Google Cloud Pubsub Exporter
⚠️ This is a community-provided module. It has been developed and extensively tested at Collibra, but it is not officially supported by GCP.
This exporter sends OTLP messages to a Google Cloud Pubsub topic.
The following configuration options are supported:
project (Optional): The Google Cloud Project of the topics.
topic (Required): The topic name to send OTLP data over. The topic name should be a fully qualified resource
name (eg: projects/otel-project/topics/otlp).
compression (Optional): Set the payload compression, only gzip is supported. Default is no compression.
watermark Behaviour of how the ce-time attribute is set (see watermark section for more info)
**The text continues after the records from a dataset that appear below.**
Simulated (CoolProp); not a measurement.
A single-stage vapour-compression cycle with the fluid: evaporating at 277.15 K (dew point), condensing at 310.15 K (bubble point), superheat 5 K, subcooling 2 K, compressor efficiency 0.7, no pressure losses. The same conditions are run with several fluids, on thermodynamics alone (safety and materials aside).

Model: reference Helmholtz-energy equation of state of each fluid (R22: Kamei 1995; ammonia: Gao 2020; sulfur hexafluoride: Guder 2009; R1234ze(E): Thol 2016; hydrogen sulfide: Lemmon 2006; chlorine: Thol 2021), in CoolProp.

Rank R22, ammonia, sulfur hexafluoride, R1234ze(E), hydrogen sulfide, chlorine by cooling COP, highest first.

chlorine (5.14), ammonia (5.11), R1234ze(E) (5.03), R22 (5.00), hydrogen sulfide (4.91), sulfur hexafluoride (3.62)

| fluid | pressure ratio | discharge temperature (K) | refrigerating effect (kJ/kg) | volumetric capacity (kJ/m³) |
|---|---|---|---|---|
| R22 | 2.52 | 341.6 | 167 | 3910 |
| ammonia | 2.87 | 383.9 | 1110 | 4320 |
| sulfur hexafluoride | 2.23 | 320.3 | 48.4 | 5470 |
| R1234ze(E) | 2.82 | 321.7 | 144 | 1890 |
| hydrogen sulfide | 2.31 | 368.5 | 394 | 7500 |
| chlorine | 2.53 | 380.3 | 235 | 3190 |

behavior (Optional): current sets the ce-time attribute to the system clock, earliest sets the attribute to
the smallest timestamp of all the messages.
allow_drift (Optional): The maximum difference the ce-time attribute can be set from the system clock. When the
drift is set to 0, the maximum drift from the clock is allowed (only applicable to earliest).
endpoint (Optional): Override the default Pubsub Endpoint, useful when connecting to the PubSub emulator instance
or switching between global and regional service endpoints.
insecure (Optional): Allows performing “insecure” SSL connections and transfers, useful when connecting to a local
emulator instance. Only has effect if Endpoint is not ""
ordering: Configures the PubSub ordering feature, see
ordering section for more info.
enabled (default = false): Enables the ordering. Default is disabled.
from_resource_attribute (no default): resource attribute that will be used as the ordering key. Required when
ordering.enabled is true. If the resource attribute is missing or has an empty value, the messages will not be
ordered for this resource.
remove_resource_attribute (default = false): if the ordering key resource attribute specified
from_resource_attribute should be removed from the resource attributes.
traces, metrics and logs (Optional): Allows overriding the standard OTLP Protobuf
encoding and the message attributes.
attributes.
encoding (Optional): An encoding extension, if not specified it uses the default Protobuf marshaller.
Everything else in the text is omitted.